Multiscale modeling of the elastic behavior of architectured and nanostructured Cu-Nb composite wires

TL;DR

This study develops and compares multi-scale models to predict the elastic behavior of nanostructured Cu-Nb composite wires, validated by experimental data, aiding in the design of high-performance magnetic field generators.

Contribution

It introduces a comprehensive multi-scale modeling approach combining mean-field and finite element models for Cu-Nb wires, highlighting the impact of textures on elastic properties.

Findings

Models show good agreement with experimental data.

Crystallographic and morphological textures significantly influence elastic behavior.
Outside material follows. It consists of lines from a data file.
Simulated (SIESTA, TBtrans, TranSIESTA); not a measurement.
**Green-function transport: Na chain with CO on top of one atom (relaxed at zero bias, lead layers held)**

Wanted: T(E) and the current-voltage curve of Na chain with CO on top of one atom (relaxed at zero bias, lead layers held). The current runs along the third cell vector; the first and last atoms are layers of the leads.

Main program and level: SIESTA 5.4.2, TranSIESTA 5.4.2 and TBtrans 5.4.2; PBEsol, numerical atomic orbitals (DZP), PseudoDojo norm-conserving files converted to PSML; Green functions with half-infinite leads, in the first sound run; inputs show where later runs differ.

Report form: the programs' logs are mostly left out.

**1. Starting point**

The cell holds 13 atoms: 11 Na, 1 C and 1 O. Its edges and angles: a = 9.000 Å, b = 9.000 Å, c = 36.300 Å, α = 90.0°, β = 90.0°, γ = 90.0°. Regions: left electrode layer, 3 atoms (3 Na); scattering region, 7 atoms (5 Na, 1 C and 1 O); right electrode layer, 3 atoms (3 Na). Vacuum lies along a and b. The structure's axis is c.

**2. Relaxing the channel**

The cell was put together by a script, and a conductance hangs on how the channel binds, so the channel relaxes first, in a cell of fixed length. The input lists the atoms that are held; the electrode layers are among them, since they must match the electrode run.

Multi-scale modeling reduces computational effort while maintaining accuracy.

Abstract

Nanostructured and architectured copper niobium composite wires are excellent candidates for the generation of intense pulsed magnetic fields (>90T) as they combine both high strength and high electrical conductivity. Multi-scaled Cu-Nb wires are fabricated by accumulative drawing and bundling (a severe plastic deformation technique), leading to a multiscale, architectured, and nanostructured microstructure exhibiting a strong fiber crystallographic texture and elongated grain shapes along the wire axis. This paper presents a comprehensive study of the effective elastic behavior of this composite material by three multi-scale models accounting for different microstructural contents: two mean-field models and a full-field finite element model. As the specimens exhibit many characteristic scales, several scale transition steps are carried out iteratively from the grain scale to the macro-scale. The general agreement among the model responses allows suggesting the best strategy to estimate the effective behavior of Cu-Nb wires and save computational time. The importance of crystallographical and morphological textures in various cases is discussed. Finally, the models are validated by available experimental data with a good agreement.